Hacker News new | ask | show | jobs
by TekMol 999 days ago

    they work like auto commit
Which makes the code way simpler and performance way higher.
1 comments

No it does not. If you tune your innodb for the hardware you have your inserts will be significantly faster.

This whole thread reads like a few folks tried some setup without bothering to turn a single nerd knob and then complained about the results.

Innodb > myisam in any case where you’re actually inserting.

The opposite of true. InnoDB updates the memory view and writes a journal; then it writes the disk view; it maintains a highwater mark for the journal somehow, not sure I care. MyISAM just writes the disk view; no journal is written.

So what happens with InnoDB as writes increase is that eventually you get freezes while the disk view catches up, which frees up journal space so it can go on another writing spree. If you try to shut down the database during one of these freezes it hangs. If you force it to restart anyway, it immediately freezes again on restart... until it frees up some journal space. Paradoxically in this case you have to decide how long of a freeze you can tolerate and reduce the size of the journal(s) accordingly.

MyISAM doesn't write the journal, so it doesn't have journal writes. "Half as many writes" is the best case, in practice there are additional writes pertaining to indexes. (You can be even more clever and disable updating indexes or even drop all indexes and re-create them after all table writes are completed. You can even write to some temp table, build the indexes on it, then rename it to the actual table; or fail over to a new node with the refreshed tables.)

Everything I know about tuning InnoDB I learned tuning DEC RDB (based on the KODA engine, Oracle bought RDB to get the KODA engine for its distributed locking implementation), not much has changed in 30+ years.

Ok but row level locking. I love this conversation btw. We could be having this same discussion in 2013 with seemingly very few differences. Shows what shit oracle’s stewardship of MySQL has been.
Ok but mtbl. There's a whole culture devoted to immutable (write once) databases at very large scale. There's another whole culture which thinks ACID shouldn't apply to distributed systems and that global context should be avoided.

In the context of cloud, (MariaDB versus MySQL) what both brand options offer is multiple engine support. The cloud tends to offer its own engines, under its own brand(s).

Not true.

I have been sitting together with folks whose life is configuring MySql and they couldn't tune InnoDB to match the performance of MyIsam.

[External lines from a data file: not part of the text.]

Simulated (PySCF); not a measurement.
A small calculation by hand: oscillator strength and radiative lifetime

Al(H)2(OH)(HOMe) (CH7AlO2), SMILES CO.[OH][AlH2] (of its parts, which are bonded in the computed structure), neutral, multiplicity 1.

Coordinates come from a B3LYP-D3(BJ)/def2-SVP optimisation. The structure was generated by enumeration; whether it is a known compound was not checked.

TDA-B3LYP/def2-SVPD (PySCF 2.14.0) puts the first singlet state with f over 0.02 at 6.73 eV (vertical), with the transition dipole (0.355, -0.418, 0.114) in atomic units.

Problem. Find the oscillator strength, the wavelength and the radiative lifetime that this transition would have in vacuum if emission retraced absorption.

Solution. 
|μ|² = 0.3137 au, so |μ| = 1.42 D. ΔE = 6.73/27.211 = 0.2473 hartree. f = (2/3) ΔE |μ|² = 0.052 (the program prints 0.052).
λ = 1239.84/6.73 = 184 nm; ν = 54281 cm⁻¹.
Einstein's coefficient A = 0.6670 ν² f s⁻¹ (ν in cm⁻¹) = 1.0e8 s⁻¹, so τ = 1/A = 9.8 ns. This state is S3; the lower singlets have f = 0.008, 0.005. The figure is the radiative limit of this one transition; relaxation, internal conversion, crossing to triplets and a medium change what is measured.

This was for an application which did a long running numbercrunching job on a large database with a mix of inserts/updates/selects.

Might be different for other types of workloads. But for this workload, InnoDB did not stand a chance even with a lot of tuning.

That depends on what you're doing.

For initial bulk file loads using mysqlsh [0], MyISAM doesn't stand a chance because it takes a table lock, so the tool can't parallelize the import like it can with InnoDB.

I wrote a small script to test this [1]. tl;dr 12,500,000 rows totaling 2.75 GB took 6 min 57.2374 sec at 6.59 MB/s for InnoDB, and 11 min 18.4550 sec at 4.05 MB/s for MyISAM. During the test, whereas the InnoDB load utilized multiple cores, the MyISAM load only saturated a single core.

Now, normal INSERTs are likely another story. Working on that test now.

[0]: https://dev.mysql.com/doc/mysql-shell/8.0/en/mysqlsh.html

[1]: https://gist.github.com/stephanGarland/06ff4820f99e5966ba097...

Python script [0] to do bulk INSERTs. I TRUNCATEd the tables, chunked 10,000 INSERTs at a time, and recorded the results. This was split into two passes of 12,500,000 rows each, committing after each chunk of 10K rows.

tl;dr On an empty table, InnoDB is 1.7% slower than MyISAM. On a full table (I raised bulk_insert_buffer_size to 128 MiB, which is a MyISAM-only optimization, and is more than enough to handle 10,000 rows of my data [21 MiB]), they are effectively identical, with InnoDB being 0.1% slower than MyISAM.

It's worth noting that this is with InnoDB's defaults for doublewrite enabled. If (and only if) you're using ZFS, you can disable that, and get an enormous speed boost. These data dirs are on XFS, so I didn't disable the doublewrite buffer.

Finally, I tried some simple `SELECT COUNT(*) WHERE user_id <= ...` - `user_id` is the PK and a UUIDv7, inserted in order so as to avoid page splits for InnoDB. Not as familiar with MyISAM's page layout, but I assume it at least isn't _hurt_ by ordering on insertion. The value selected was near the end (~1000 away), so it had to do a huge covering index scan.

For InnoDB, I saw [22.01, 22.39, 22.69] seconds. For MyISAM, I saw [27.12, 27.53, 26.81] seconds.

If you're able to give me some specific workloads, or settings to tweak for MyISAM, I'm very willing to redo the test, but as of now I'm unconvinced that MyISAM has an edge.

[0]: https://gist.github.com/stephanGarland/cc505a9d9c0d044a340fa...

I can't remember what exactly was slow, but some characteristics of the workload:

Some of the tables were so big that neither the table itself nor the indexes fit into memory.

The important tables where rather narrow. Like 5 integer fields or so. But long (tens of millions of rows? hundreds of millions? Can't remember).

The queries were a continous mix of selects, updates and inserts.

Some of the selects were based on multiple criteria (SELECT ... FROM ... WHERE x=... AND y=...).

Some of the updates were too (UPDATE ... WHERE x=... AND y=... SET ...).

None of the queries took very long. The machine was doing hundreds of queries per second if I remember correctly.

The whole process took weeks (billions of queries, if I remember correctly).

It'll probably take me longer than you'll maintain interest in this thread, but I'll reply when done anyway.

I've created 3 tables with an auto-incrementing unsigned bigint as the PK, and then 4 unsigned int fields with random values. Each table has 25,000,000 rows (and has unique values, modulo the PK). Once they're loaded, and I come up with some queries, I'll create some indices, and then reduce the buffer pool to < index size to mimic those conditions.

I won't be doing billions of queries, though :p

That could be of the transactions, innodb will keep your data reads intact (of that is not of importance, if the update is more important than the result based on the current state of the data, for example with UPDATE SET field = field + 1)

You could maybe have matched with a change in the transaction isolation level for innodb

Tbh it sounds like a whalescript to me. Often it's not the database's fault the performance is bad ;)